Downset calculation code

I'm looking to port a Python script I have over to Swift, partly for some performance benefits, and partly to dip my toe into a new language.

My program computes what is called the downset of a permutation of $[n] := \{1,2,\cdots,n\}$. For me, a permutation of $[n]$ is a tuple containing each integer precisely once. Deleting the entry $\pi(i)$ from a permutation $\pi = \pi(1) \pi(2) \cdots \pi(n)$ produces a permutation $\sigma = \pi(1) \pi(2) \cdots \pi(i-1) \pi(i+1) \cdots \pi(n)$ with each entry larger than $\pi(i)$ lowered by $1$. The downset of a permutation is the set of all permutations which can be obtained by a sequence of such deletions. I'm calculating it so that the downset is sorted by rank: I'll return an array L such that L[m] is the set of permutations in the downset of length m.
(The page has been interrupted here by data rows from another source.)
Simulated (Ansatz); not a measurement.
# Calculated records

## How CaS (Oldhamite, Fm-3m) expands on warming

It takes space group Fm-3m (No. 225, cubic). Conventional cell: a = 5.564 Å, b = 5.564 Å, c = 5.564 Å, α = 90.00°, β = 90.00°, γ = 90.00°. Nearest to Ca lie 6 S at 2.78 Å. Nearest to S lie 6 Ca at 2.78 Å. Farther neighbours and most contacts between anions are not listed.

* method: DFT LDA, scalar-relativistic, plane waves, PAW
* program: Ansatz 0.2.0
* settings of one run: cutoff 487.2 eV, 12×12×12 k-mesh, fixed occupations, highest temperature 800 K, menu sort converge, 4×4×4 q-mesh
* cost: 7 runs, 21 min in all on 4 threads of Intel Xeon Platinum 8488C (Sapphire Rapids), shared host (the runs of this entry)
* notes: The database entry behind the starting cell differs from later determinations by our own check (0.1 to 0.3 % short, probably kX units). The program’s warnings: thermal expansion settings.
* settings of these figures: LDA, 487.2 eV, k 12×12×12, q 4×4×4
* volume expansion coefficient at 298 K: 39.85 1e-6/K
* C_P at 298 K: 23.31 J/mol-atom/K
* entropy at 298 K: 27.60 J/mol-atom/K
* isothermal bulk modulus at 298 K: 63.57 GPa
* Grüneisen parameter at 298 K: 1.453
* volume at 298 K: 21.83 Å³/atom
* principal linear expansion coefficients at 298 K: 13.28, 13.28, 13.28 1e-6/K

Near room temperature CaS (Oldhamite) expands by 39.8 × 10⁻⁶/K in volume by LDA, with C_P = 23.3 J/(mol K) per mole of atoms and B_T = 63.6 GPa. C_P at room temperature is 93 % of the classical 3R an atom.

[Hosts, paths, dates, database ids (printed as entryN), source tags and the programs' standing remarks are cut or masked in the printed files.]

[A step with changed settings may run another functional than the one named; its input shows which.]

Here's the working Python3 code I have:

def one_deletion(sigma,i):
""" Deletes by value, not by index.
"""
smaller_perm = tuple(val if val < i else val-1 for val in sigma if val != i)
return smaller_perm

def downset(pi):
L = []
new_perms = {pi}
L.append(new_perms)
for _ in range(len(pi)):
old_perms = new_perms
new_perms = set()
for sigma in old_perms:
new_perms.update(one_deletion(sigma,i) for i in sigma)
L.append(new_perms)
return L[::-1]

if __name__ == "__main__":
u3 = tuple([2,5,3,1,4])
print(downset(u3))


In trying to port this to Swift code, I've learned a lot! Here's my code:

struct Permutation: Hashable {
let perm : Array<Int>
var hashValue: Int {
return perm.description.hashValue
}
static func == (lhs: Permutation, rhs: Permutation) -> Bool {
return lhs.perm == rhs.perm
}
}

func one_deletion (sigma: Permutation, i: Int) -> Permutation {
var A = [Int]() // Empty array of integers
for val in sigma.perm {
if val < i {
A.append(val)
} else if val > i {
A.append(val-1)
}
}
let B = Permutation(perm:A)
return B
}

func downset (pi: Permutation) -> [Set<Permutation>] {
var L = [Set<Permutation>]()
var new_perms = Set([pi])
L.append(new_perms)

for _ in pi.perm {
let old_perms = new_perms
new_perms = []
for sigma in old_perms {
for val in sigma.perm {
new_perms.insert(one_deletion(sigma:sigma, i:val))
}
}
L.append(new_perms)
}
return L
}

let u3 = Permutation(perm:[2,5,3,1,4])
print(downset(pi: u3))


Now, some questions!

1. Is there a better way to make an array of integers hashable in Swift? Here, two Permutation objects are the same when they're literally the same tuple, so hashing by description works.
2. Are there any obvious things I'm doing wrong in Swift? In practice, this code is slower than my Python code.

Any general purpose comments are encouraged as well.

• Could you provide a sample of the outputs of the program with some input values? Because I did not understand what a downset permutation actually is. Apr 16, 2018 at 3:59

Naming

According to the Swift API Design Guidelines,

Names of types and protocols are UpperCamelCase. Everything else is lowerCamelCase

therefore it should be func oneDeletion, oldPerms, newPerms etc.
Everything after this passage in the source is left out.